Western wildfires: Flames fly through 3 hot, dry states

Wildfires are charring parched parts of the West. Here's a look at the latest hotspots and what crews are doing to control them.

ALASKA

Crews have wrangled two large wildfires north and south of Anchorage as dozens of blazes burn about 160 square miles in Alaska.

One fire forced the evacuation of campsites on the Kenai Peninsula and destroyed at least eight structures since Monday.

More than 320 firefighters battled the nearly 12-square-mile blaze in the Kenai National Wildlife Refuge as temperatures heated up. Some people began returning Thursday, when they were seen washing fire retardant off their homes.

The other major fire is in the state's dog-mushing territory. It has burned about 12 square miles and destroyed 26 homes. Fire managers say residents who lost homes can begin returning to their properties Friday. A voluntary evacuation order remains in place.

Altogether, 49 active fires are burning. Of those, crews are fighting 11 and monitoring the others.

ARIZONA

Firefighters are controlling a smoky brush fire near a rural Arizona community with help from an unusual source - a railroad.

Arizona State Forestry spokesman Mike Reichling said Friday that it is the first time he has seen a train at a wildfire specifically to put out the flames.
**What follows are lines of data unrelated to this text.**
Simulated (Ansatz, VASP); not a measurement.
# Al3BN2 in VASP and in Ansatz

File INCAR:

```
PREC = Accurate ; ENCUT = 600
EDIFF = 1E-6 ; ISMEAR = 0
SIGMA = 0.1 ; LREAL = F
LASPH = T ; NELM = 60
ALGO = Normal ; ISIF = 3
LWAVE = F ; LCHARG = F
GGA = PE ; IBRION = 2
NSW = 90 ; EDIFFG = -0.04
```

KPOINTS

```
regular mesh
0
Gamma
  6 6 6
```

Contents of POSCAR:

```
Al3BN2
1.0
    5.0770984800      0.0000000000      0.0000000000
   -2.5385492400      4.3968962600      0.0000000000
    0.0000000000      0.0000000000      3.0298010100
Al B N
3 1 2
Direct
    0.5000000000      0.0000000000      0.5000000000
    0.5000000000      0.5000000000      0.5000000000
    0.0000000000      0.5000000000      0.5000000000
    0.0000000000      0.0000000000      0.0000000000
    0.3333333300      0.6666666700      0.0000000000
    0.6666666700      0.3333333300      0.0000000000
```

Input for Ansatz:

Two Copper Basin Railway converted rail cars equipped with water cannons have been dousing hotspots along the Gila River near Kearny, about 85 miles southeast of Phoenix, amid a heat wave in Arizona.

Each tank car holds up to 15,000 gallons of water and can squirt it as far as 250 feet from the track, railway President Jake Jacobson said.

The blaze has torn through nearly 2 square miles of salt cedar trees since Wednesday and is partially contained. Reichling says a handful of people who live close to the riverbed cannot yet return to their homes.

About 230 firefighters have kept it burning away from the town of 2,000 residents, officials said.

CALIFORNIA

Several wildfires are churning through the hot, dry state, with the largest in the San Bernardino National Forest growing as it incinerated dense, old-growth wilderness.

A fleet of helicopters dropped water Friday in the San Bernardino Mountains, the towering range between inland cities east of Los Angeles and the Mojave Desert.

The 17-square-mile blaze threatened about 150 structures, including old cabins and outbuildings, but none was lost, said Lyn Sieliet, a U.S. Forest Service spokeswoman.

About 1,200 firefighters battled the blaze that broke out for unknown reasons Wednesday near one of many camps in the area. It forced several hundred people to leave the camps and some vacation homes.

Crews face mountain temperatures ranging from 90 to 100 degrees and winds that carried smoke east into the desert and Coachella Valley.

Elsewhere:

A 60-acre fire was partially contained after burning three residences in Thermal, 135 miles southeast of Los Angeles.

Over 500 acres have been scorched in the Sierra National Forest, south of Yosemite National Park, and firefighters warned the blaze fed by heavy, dry brush could double in size in the next few days. Three air tankers were dousing the flames started by a vehicle, according to government reports.

A 500-acre blaze sparked by a vehicle fire burned near the central California community of Cedar Valley.

Firefighters worked to snuff out patches of fire and embers in Northern California after more than 2 square miles burned in the Shasta-Trinity National Forest, east of Eureka.